Sri Lankan FM slams ‘biased’ UN rights report

Sri Lanka’s foreign minister Sunday condemned a “preposterous” UN-commissioned report alleging war crimes in his country, revealing he stopped Canada raising it at a Commonwealth meeting.

Foreign Minister Gamini Peiris also confirmed Sri Lanka will host the next Commonwealth leaders’ meeting in 2013, saying that none of the 54-nation bloc raised the prospect of moving it during this year’s summit in Perth.

“There was no attempt whatsoever to revisit the issue relating to the venue,” he told reporters at the conclusion of the Perth meeting.

Ahead of Perth, Canadian premier Stephen Harper had raised concerns about Sri Lanka hosting the summit due to a UN panel’s allegations that the military massacred civilians in 2009 in the final stages of the Tamil rebellion.

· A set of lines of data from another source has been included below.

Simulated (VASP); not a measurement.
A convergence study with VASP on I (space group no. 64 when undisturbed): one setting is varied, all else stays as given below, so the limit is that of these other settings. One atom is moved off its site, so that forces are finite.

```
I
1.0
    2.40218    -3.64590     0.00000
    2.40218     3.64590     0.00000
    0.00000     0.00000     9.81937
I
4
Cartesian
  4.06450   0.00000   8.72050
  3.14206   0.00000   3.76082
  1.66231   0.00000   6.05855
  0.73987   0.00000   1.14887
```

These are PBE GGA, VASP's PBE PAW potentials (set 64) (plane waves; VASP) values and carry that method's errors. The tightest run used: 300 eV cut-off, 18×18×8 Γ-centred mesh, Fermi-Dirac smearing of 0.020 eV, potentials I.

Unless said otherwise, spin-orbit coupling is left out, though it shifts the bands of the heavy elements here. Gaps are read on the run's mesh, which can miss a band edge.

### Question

Peiris said the report, commissioned by UN Secretary General Ban Ki-moon, relied on anonymous, subjective evidence, dismissing its allegations that tens of thousands of civilians were slaughtered in the last days of the civil war.

“It is biased, it violates the rudimentary principles of natural justice, we reject it in its entirety,” he said.

“We have told all (Commonwealth) delegates of the reasons why we find the report totally unacceptable… it is a travesty of justice and preposterous.”

Peiris said Canada had attempted to raise the topic of human rights in Sri Lanka during a meeting of foreign ministers at the Perth summit but he successfully argued it was an inappropriate forum to discuss the issue.

“My submission to the chair and the delegates was that this was entirely inappropriate,” he said.

“I said that this was an attempt to politicise the proceedings… my submission was that far from strengthening the Commonwealth, this development would not augur well for the future of the Commonwealth at all.”

Peiris said he received support from 15 other countries and “the chair then decided that the matter could go no further”.

A number of countries, including Australia and Canada, have called for the UN Human Rights Council to investigate the panel’s report, which Ban forwarded to the rights watchdog last month.

Amnesty International said it was outraged that the Commonwealth bloc, comprising mainly former British colonies, had not pressed Sri Lanka on the issue in Perth and would hold its 2013 summit in Colombo.

“It is an absolute disgrace that Commonwealth leaders have agreed to hold their next meeting in Sri Lanka in spite of its appalling human rights record,” Amnesty official Claire Mallinson said.

“They are allowing war crimes to go uninvestigated, unpunished and unaccounted for.”